Christ The King
25 November 2018
The year is 1925. The Great War ended seven years earlier (and this fall marked 100 years) but the seeds of the second world war are being planted as nationalism arises several countries, Germany as it bent under the burden of the peace agreement that ended the war. Stalin was consolidating his brutal regime in Russia. Woodrow Wilson had tried unsuccessfully to get nations to join together to work out the problems they faced without resorting to wars. Mussolini was gathering strength and power in Italy, which perhaps is what inspired the Vatican. Pope Pius the 11th issues an encyclical entitled Quas Primas (in the first) which stated that The Church has the right to freedom and immunity from the state, that leaders and nations would see that they are bound to give respect to Christ, and that the faithful would gain strength and courage from the celebration of the feast as we are reminded that Christ must reign in our hearts, minds, wills, and bodies. We are to detach ourselves from earthly things and to have a spirit of gentleness. This was the origin of Christ the King, or the Reign of Christ. It is a fitting way to end the church year, is it not?

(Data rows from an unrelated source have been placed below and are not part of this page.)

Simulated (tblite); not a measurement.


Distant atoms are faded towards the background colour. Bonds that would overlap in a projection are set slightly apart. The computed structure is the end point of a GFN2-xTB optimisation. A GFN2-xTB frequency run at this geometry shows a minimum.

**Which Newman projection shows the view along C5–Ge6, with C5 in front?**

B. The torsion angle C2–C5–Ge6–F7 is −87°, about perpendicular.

The times in which we live may not be all that different from those of Pope Pius. Look around and what do you see but a rise in nationalism. America first, Brexit, and the increasing popularity of political parties in Europe that are anti-immigrant and pro-ethnically “pure” nations. Our president sends troops to the border to head off what he terms an invasion. The congressman from our district supported a right-wing nationalist in Canada for a mayoral election.
Into this fray steps Jesus. He does this every year the last Sunday in November. The focus may be a bit different in each of the three lectionary cycles, but the question is the same and it is simple: to whom do you pledge your allegiance? I don’t mean you cannot both be a citizen of the United State and a Christian, but your ultimate loyalty can only go to one place.
We all belong to tribes or clans. You may think of it as “primitive” or something that only aborigines and indigenous people “do”, but we all belong to our clans. They can form along many lines and in many ways. I recently became aware of a group called More in Common that is doing research on what seems to be dividing the United States but more importantly how can we bridge those divides. That group categorized Americans into seven groups from Progressive Activists on the far “left” to Traditional Liberals, Passive Liberals, Politically Disengaged, Moderates, Traditional Conservatives, and Devoted Conservatives at the far “right”. No surprise: I was as far to the left as you could get. But my point here is not to tell you that we need to engage in tribalism; it is rather to say that as human beings we find ourselves with passionate beliefs that categorize us; we find ourselves race or ethnicity or education or by where we happened to be born and/or raised as different ways that we define ourselves. I am a loyal citizen of the United States of America as far as that will take me. Today we are told that we must step into a different kingdom, or better yet kin-dom, one that knows no bounds by any of the parameters that I just mentioned! It is a kin-dom of weeds and seeds, wine, treasure, prodigal children welcomed home. I am declaring that the tribe to which I place my ultimate loyalty is God. I want to be part of the reign of Christ because I have seen what that kingdom is like and, believe me, it is paradise. I have glimpsed what it is: a place of transformation, where mercy and justice prevail and where there is true equality. Yet paradoxically if I place my loyalty with God, with the reign of Christ, then I step into a world that is possibly more dangerous than that in which I live now.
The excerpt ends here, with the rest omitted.